ZHCSBS1A November 2013 – August 2015 HD3SS6126
PRODUCTION DATA.
8 Application and Implementation
NOTE
Information in the following applications sections is not part of the TI component specification, and TI does not warrant its accuracy or completeness. TI’s customers are responsible for determining suitability of components for their purposes. Customers should validate and test their design implementation to confirm system functionality.
8.1 Application Information
A typical application for the HD3SS6126 is a USB 3.0 KVM switch, where one of two USB hosts system can be selected for an USB device. These guidelines are also suitable for PCIe(Gen1,Gen2), SATA, XAUI and DP, since the HD3SS6126 device is fully compatible with these protocols.
8.2 Typical Application
Figure 6. Two Signal Sources to One Destination
Figure 7. One Signal Sources to Two Destination
8.2.1 Design Requirements
Power supply requirements:
- VDD from 3 V to 3.6 V
Control pins requirements
- VIH from 2 V to VDD
- VIL from –0.1 V to 0.8 V
Differential pairs requirements:
- VI/O_Diff from 0 V to 1.8 Vp-p
- VI/O_CM from 0 V to 2 V
TA Operating free-air temperature from 0°C to 70°C
8.2.2 Detailed Design Procedure
8.2.2.1 Power Supply
The first step is to design the power supply and determine the VCC stability and minimum current required (see Power Supply Recommendations).
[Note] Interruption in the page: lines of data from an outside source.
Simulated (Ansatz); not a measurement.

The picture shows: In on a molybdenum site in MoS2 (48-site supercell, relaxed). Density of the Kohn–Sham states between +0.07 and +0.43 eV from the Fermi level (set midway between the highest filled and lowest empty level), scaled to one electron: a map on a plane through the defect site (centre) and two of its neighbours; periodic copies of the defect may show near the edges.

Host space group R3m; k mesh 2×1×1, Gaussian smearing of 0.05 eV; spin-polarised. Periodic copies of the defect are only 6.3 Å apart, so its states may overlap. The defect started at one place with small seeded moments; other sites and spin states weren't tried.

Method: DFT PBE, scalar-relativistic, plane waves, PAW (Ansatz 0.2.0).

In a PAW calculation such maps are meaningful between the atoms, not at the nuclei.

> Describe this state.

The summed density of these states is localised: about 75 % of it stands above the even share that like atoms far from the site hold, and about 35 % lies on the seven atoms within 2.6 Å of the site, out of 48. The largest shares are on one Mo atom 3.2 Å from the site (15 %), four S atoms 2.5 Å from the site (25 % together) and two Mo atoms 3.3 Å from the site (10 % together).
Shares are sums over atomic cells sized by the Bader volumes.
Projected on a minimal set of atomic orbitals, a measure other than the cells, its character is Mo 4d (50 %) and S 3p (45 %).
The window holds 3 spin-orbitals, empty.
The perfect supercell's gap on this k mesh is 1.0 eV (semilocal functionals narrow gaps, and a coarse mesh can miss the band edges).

8.2.2.2 Differential Pairs
All of the interfaces the HD3SS6126 device supports require AC coupling between the transmitter and receiver. TI recommends using 0402-sized capacitors to provide AC coupling, but 0603-sized capacitors are also acceptable. Both 0805-sized capacitors and C-packs should be avoided. Best practice is to place AC-coupling capacitors symmetrically. A capacitor value of 0.1uF is best and the value should be matched for the +/-signal pair. The placement should be along the TX pairs on the system board, which are usually routed on the top layer of the board.
All differential pairs must have a matched impedance according to the implemented protocol: 100-Ω differential (±10%) for PCIe and 90-Ω differential (±15%) for USB 2.0 and USB 3.0.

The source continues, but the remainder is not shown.